Sebi has been showing some urgency in clearing pending offers off late. Last week alone, it cleared three offers whose combined size touched Rs 1,000 crore.
Arun Kejriwal, director, KRIS said, “The effective date has been notified as October 22. For Companies which make public announcement before October 22, the old code will apply. Many small companies, which want to get away with the old code are making these announcements. They want to complete the formalities under the old code itself.”
Experts say acquirers are keen to get past the 25 per cent mark at minimum cost. Under the new takeover code, shareholding of 25 per cent has been made an important level. Besides being the trigger for mandatory open offer, the level also qualifies promoters to make creeping acquisitions and voluntary offers. The size of the mandatory offer has also been raised, to 26 per cent.
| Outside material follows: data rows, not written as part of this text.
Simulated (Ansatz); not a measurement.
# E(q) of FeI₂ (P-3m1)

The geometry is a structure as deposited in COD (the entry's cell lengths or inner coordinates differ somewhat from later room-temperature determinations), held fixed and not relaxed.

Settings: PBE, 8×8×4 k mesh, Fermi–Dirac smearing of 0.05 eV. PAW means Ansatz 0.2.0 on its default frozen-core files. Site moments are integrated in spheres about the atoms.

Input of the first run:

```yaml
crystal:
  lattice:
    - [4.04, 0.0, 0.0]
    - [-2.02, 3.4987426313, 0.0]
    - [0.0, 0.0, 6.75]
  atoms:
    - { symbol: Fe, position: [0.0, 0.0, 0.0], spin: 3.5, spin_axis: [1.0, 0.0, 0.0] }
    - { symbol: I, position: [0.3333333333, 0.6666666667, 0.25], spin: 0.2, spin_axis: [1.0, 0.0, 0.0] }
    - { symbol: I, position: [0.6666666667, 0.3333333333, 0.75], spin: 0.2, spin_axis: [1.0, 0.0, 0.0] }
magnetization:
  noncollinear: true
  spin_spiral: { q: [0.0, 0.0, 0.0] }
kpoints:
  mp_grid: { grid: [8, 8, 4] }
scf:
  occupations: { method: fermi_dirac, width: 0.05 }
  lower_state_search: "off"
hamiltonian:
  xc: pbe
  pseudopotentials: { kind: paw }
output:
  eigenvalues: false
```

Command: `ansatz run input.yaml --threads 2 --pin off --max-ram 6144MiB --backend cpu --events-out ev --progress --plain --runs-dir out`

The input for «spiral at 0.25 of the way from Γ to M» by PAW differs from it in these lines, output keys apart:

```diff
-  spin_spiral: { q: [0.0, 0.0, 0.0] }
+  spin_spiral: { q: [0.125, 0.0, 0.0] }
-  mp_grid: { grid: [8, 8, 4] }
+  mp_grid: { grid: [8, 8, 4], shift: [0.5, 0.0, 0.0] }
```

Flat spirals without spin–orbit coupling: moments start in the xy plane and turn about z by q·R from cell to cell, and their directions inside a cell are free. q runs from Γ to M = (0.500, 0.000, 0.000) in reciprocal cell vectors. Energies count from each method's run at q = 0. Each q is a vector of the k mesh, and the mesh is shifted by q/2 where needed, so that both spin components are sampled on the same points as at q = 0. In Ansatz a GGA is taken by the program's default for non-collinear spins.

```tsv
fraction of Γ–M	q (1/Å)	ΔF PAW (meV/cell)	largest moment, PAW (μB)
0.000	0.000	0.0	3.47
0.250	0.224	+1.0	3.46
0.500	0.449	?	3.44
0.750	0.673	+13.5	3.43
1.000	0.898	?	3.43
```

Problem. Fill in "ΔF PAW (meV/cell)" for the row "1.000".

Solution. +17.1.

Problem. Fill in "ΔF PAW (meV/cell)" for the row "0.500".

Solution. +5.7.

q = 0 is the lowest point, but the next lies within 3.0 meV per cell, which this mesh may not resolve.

In three of the above companies, Jaihind projects, Pitti laminations and Shree Ram Urban Infra, promoter group shareholders have made the open offers to increase stakes. Saurabh Agarwal, director, Kennis Group said, “The biggest change in the new takeover code is the shifting of initial trigger from 15 per cent to 25 per cent. Promoters who are holding in between 15 and 25 per cent stake could land in trouble. Many of these people will be looking to raise stake and cross the limit.”
He, however, added individual open offers need to be analysed separately to ascertain the reason for making the offer.